To understand how we get to the point of robot dogs balancing on bouncy balls or humanoids playing soccer, we start with data.
What are the different types of data?
There are two primary methods robotics companies (either those building foundation models for generalized physical intelligence or those developing end-to-end applications with integrated hardware) leverage for their data inputs: real or synthetic.
Real-World Data: This entails captured image and video footage of target actions occurring in real life, and is often considered the holy grail for training data. For example, Waymo released a portion of their driving database, sharing thousands of sensor, mapping, and imagery data of on-the-road conditions, and the LeRobot community on HuggingFace offers a range of datasets for common actions such as sorting and stacking.
Companies looking to use real-world data can rely on publicly available sources (such as those mentioned above), their own proprietary data (collecting the necessary information through real-world interactions), or using third-party systems to collect the data on their behalf. Startups like DXTR and Roughneck provide data collection platforms where robotics companies can request and structure their real-world data collection practices.
Synthetic Data: Synthetic data are artificial datapoints that have been generated to simulate real-world data. For example, if a company is training a model to understand food preferences and provide restaurant and recipe recommendations based on user preferences, it could create a dataset based on the specific data needs they are seeking, such as:
By using a synthetic dataset, companies can leverage far more data when training their models, often at lower costs than collecting real-world data. However, synthetic data may include biases or inconsistencies not present in real-world data, so it is vital to keep in mind when training models. Companies aiming to use synthetic data can leverage tools like NVIDIA’s physical AI synthetic dataset or Synthetic Data Generation platform. Startups like AuraML and Kyral, and academic projects like Synthetica, support the creation of synthetic datasets for a wide range of use cases.
As Nicholas Radich, co-founder of Roughneck, shared:
“What powered breakthroughs in vision and language wasn’t just smarter models, it was access to the right datasets. Robotics has no equivalent foundation yet, which is why embodied data infrastructure is so critical.”
How is the data collected?
Real-world data for robotics training and development is collected through a wide range of sources, from cameras to LiDAR to torque sensors and actuator feedback. Depending on the use case, environmental data such as factory floor layouts or terrain models can help with navigation, and CAD models and internal knowledge bases can help with action planning and execution. For example, if you’re trying to collect visual data within a large unstructured environment (such as a construction site, warehouse, or manufacturing facility), Boston Dynamics offers a tutorial on leveraging Spot and simple webcams to autonomously collect data. Furthermore, the HARPER dataset is a unique lens into potential interactions between a human and Spot robot, anticipating avoidance routes in case of any potential crashes, using motion capture cameras in both RGB and greyscale, as well as depth sensors, to generate skeletal representations with sub-millimeter precision.

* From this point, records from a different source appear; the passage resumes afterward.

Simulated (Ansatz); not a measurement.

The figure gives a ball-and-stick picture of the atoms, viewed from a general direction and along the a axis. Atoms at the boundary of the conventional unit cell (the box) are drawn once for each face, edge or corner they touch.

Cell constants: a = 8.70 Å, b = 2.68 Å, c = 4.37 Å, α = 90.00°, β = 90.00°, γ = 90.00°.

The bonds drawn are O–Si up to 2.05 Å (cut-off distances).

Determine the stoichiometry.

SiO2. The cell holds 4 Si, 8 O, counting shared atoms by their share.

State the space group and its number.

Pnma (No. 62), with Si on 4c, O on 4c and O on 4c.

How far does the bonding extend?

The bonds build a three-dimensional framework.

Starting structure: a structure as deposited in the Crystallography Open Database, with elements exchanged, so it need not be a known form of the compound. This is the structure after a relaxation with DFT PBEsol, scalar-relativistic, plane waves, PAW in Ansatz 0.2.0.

When researchers and developers are defining their data collection process, they often include a few key specifications around the types of data they are hoping to collect, including the category, quantity, and task diversity. More specifically, datasets can include information from video cameras (either RGB or greyscale); LiDAR, RADAR, and other depth perception sensors; audio recorders; or infrared and multispectral cameras. Depending on the use case and type of robot being trained, developers may select between area or line scan cameras, which can capture the movement of an object over time (such as atop a conveyor belt), or rolling or global shutter cameras, which can capture real-time pictures of fast-moving objects with minimal distortion. Although a simple rule of thumb may be that more data is better in terms of capturing potential edge cases and a variety of conditions (such as the impact of fog or rain, or shadows depending on light during various times of the day), thoughtfully planning for different scenarios and tasks (such as a pedestrian running into the road or an unexpected falling object for autonomous driving use cases, or a human colliding with a warehouse robot) is also important.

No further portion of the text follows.